In other news, I still have very little idea what I am taking for classes in the Fall. Today was the close of "Pre-registration," and now all wait for the publishing of lottery lists for limited enrollment classes. It seems like more and more classes are limited enrollment every year. The lists are expected to come out approximately 11 days before classes start, and, as per the usual at NUSL, not being on a lottery list (and thus not secured a spot in the class) means you need to show up and see if you can get in the class. Which means I have to come by the books to read for the first day, without actually buying them. Frustrating.
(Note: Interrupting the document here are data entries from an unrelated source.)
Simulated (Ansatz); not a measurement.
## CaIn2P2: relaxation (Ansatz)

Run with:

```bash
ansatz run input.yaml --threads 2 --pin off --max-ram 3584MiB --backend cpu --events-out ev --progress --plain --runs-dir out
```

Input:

I can say this, though, it looks very much like I will be taking Professional Responsibility, Disability Law, and Trusts and Estates. I hope very much to take International Criminal Law AND Section 1983 Litigation (suing the cops and the Government for doing bad things "in the name of the law"), but I think I will only be able to take one. After all, adding both would make five classes on top of being a TA for the first-years' writing class and the Managing Editor of the Journal. We'll see. If I get lucky maybe I'll give it a go and see if I can handle it. If so, then I'd only have to take two classes my final quarter. And that, ladies and gents, would be golden.

August 7, 2009

Outta 'Ere

Screeching tires indeed. In a little less than five hours I will be Boston-bound. In an interesting repeat of my last DC co-op and trip home, I will very much be attemping to recreate scenes from "Smokey and the Bandit." Hopefully, though, there will be very little Smokey in pursuit.

Yesterday, I gave an oral argument of my brief in front of a panel of Appellate Division attorneys. The argument was...okay...but the experience was great. My brief and its own arguments are still very much in flux, so my oral argument got penned down with legal theories and questions that will probably have but an ancillary place in my final draft. Again, it was great experience. The more the better. The attorneys were fairly unrelentless in asking me questions, as if I was arguing in front of a Court of Appeals, and truly held my feet over the fire.

Aside from co-op, the Editorial Boards of the Journal recently had a switching of the reigns meeting (a necessary process as one rotation is leaving and one coming in), and my days since have been peppered with administrative work for the Journal. As Managing Editor, my chief function is supervision and management of the staff. So, I have been planning recruitment, retention of last year's staff, etc. If I wasn't sure before that it's going to be a busy quarter, I am now.

Now if only I had any clue as to what classes I will be taking, so I could plan meetings around that schedule, plan office hours, buy books BEFORE classes begin...etc.